China helping lift Africans out of poverty
Making joint efforts with Africa to eliminate poverty and achieve common development is a responsibility we should shoulder today for future generations, said Chinese Foreign Minister Wang Yi, during an address at the Africa- China High- Level Dialogue and Think Tank Forum. Africa needs to lift 400 million out of poverty, and China still has over 40 million living below the poverty line, he noted during the address in the Ethiopian capital of Addis Ababa on Wednesday. He called eliminating poverty the common goal that Chinese and African people are working for and an indispensable demand for human progress.
Both China and African nations are developing countries that once suffered from colonialism and invasion by Western powers.
Currently, they are both confronted with the task of poverty relief and development. China, which has enjoyed rapid development over the past decades, has the responsibility and obligation to help its African partners in the endeavor of poverty alleviation and development.
Back in May 2014, Chinese Premier Li Keqiang said in his speech at the opening ceremony of the 24th World Economic Forum on Africa in Abuja, Nigeria, “Promoting mutually beneficial cooperation between China and Africa, with a combined population of more than 2.3 billion, contributes to the well- being of the two peoples and more balanced growth of the world economy. This in itself is the most significant inclusive growth in the world.”
China’s sincere, open and mutually beneficial cooperation with Africa benefits nearly one third of the global population, which is of great significance to the balanced development of the world economy and the overall progress of human society.
To further reduce poverty worldwide, China has spared no effort to completely eliminate poverty within the country before the end of 2020 and attached great importance to exchanges and cooperation with other developing countries, in particular African states.
When Chinese President Xi Jinping attended the UN Sustainable Development Summit 2015 in New York, he announced that China would set up an Assistance Fund for South- South Cooperation and pledge $ 2 billion in its first phase to support the developing world in putting in place their post- 2015 development agenda.
During the Belt and Road Forum for International Cooperation in mid- May, Xi again unveiled a wide spectrum of substantial aid and assistance programs. “We will provide emergency food aid worth 2 billion yuan ($ 292 million) to developing countries along the Belt and Road and make an additional contribution of $ 1 billion to the Assistance Fund for South- South Cooperation. China will launch 100 ‘ happy home’ projects, 100 poverty alleviation projects and 100 health care and rehabilitation projects in countries along the Belt and Road. China will provide relevant international organizations with $ 1 billion to implement cooperation projects that will benefit the countries along the Belt and Road,” he said at the highprofile meeting, the first of its kind, in Beijing.
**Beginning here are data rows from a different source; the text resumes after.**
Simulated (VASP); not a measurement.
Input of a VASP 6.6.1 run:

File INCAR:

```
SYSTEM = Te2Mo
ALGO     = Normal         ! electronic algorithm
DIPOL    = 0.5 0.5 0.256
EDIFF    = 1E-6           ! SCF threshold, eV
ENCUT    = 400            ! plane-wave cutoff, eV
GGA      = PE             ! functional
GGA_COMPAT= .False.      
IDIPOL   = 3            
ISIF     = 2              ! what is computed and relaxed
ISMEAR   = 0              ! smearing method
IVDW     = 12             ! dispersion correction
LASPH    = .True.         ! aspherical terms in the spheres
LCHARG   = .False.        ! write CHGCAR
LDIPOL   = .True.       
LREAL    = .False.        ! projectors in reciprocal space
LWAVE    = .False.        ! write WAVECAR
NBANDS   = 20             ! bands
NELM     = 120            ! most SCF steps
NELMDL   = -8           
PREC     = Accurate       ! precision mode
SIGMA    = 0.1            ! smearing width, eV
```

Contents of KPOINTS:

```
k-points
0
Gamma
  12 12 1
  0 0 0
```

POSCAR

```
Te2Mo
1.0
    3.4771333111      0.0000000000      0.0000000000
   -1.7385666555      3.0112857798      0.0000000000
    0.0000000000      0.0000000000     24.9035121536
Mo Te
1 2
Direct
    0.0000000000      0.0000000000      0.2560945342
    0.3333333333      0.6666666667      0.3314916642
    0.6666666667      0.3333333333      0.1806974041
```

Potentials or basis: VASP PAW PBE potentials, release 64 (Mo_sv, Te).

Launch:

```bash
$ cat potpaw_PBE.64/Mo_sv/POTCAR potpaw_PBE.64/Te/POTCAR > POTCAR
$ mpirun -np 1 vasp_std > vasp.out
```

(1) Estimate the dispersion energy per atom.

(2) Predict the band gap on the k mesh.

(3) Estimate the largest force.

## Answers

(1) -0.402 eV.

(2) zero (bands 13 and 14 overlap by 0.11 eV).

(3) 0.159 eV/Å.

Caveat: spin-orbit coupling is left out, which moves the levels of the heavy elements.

Since the African continent, which has the biggest number of developing countries, is confronted with the toughest task in poverty relief, helping lift them from poverty has been a leitmotif of Sino- African relations over the past 50 years. In the 1960s and 1970s when China was struggling with its own distressed economy, it still managed to build the 1,860- kilometer Tanzania- Zambia Railway at the cost of around $ 455 million.
For the past decades, China, with increasing economic power, beefed up support for Africa in development aid, economic and trade cooperation and experience sharing. It also helped the continent benefit as much from globalization as possible and let its voices heard on the world stage. China even set “Supporting Industrialization in Africa and Least Developed Countries” as a G20 initiative during the G20 Hangzhou summit last September, writing it into the G20 communiqué for the first time in history.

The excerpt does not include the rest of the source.